New Florida Law on Child Support:
How to avoid overpaying after one child reaches majority if you have two or more children with the same person
by Lilliana Real, Esq.
If one child turns 18, the child support should be adjusted but it does not adjust automatically, unless it is part of the Marital Settlement Agreement or other agreement if the case is a paternity case instead of divorce. Now, Florida law mandates that every agreement contain a child support amount for all children and then a child support amount for the children as each child turns 18. This is to prevent parents from overpaying for child support after a child turns 18 years old.
Normally, in an agreement involving child support in Florida where there is more than one child, the child support is calculated for all the children and the obligation would terminate when a child would turn 18 or at 19 if while 18 she is still in school with good grades and a reasonably expectation that he/she would graduate high school at 19. However, the problem was that in order to reduce the child support after one of the children turned 18 or 19 as describe above, the payor of the child support had to file a petition in court to modify the amount and many times the payor parent just forgot or did not want the hassle of going back to court and as such, overpaid child support.
The Florida legislature discovered this problem and passed a law effective January 2011, that requires that in every case with more than one child, the amounts have to be calculated and placed into the agreement for when each child’s support terminates so that for example if there are three children, there must be three child support guidelines and three amounts, one to be paid when all three children are below 18 or 19, one to be paid when the first child turns 18 or 19 and one to be paid when the second child turns 18 or 19 (“majority”).

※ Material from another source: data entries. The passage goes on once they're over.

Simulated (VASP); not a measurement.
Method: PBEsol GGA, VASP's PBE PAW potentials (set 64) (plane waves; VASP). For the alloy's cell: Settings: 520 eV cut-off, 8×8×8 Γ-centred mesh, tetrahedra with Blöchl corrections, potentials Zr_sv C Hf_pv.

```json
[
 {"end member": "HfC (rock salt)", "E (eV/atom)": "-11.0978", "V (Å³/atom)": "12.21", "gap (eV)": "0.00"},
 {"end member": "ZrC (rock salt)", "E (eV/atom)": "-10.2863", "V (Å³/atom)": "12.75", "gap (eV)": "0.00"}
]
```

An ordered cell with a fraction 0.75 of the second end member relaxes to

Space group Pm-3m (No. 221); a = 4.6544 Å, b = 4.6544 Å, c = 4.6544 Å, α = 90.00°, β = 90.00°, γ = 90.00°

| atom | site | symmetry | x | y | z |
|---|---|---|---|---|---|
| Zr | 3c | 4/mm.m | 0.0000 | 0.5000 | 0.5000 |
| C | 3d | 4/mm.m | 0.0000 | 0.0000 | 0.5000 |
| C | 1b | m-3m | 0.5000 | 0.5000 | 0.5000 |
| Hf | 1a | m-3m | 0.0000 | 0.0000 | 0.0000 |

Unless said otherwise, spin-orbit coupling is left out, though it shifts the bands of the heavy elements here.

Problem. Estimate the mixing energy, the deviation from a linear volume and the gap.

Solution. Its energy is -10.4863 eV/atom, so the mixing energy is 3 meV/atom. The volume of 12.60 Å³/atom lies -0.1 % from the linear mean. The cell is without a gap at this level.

Now that the law has changed, it is a good idea to review your Marital Settlement Agreement or Agreement in a Paternity case in Florida to see if your agreement has the various amounts of child support and the dates when the child support amount will change. If your agreement does not contain the different amounts when your child support changes as your children reach majority and dates when those amounts are set to change, then you should go to court to have your agreement amended before one of your children reaches majority so that you do not end up overpaying child support.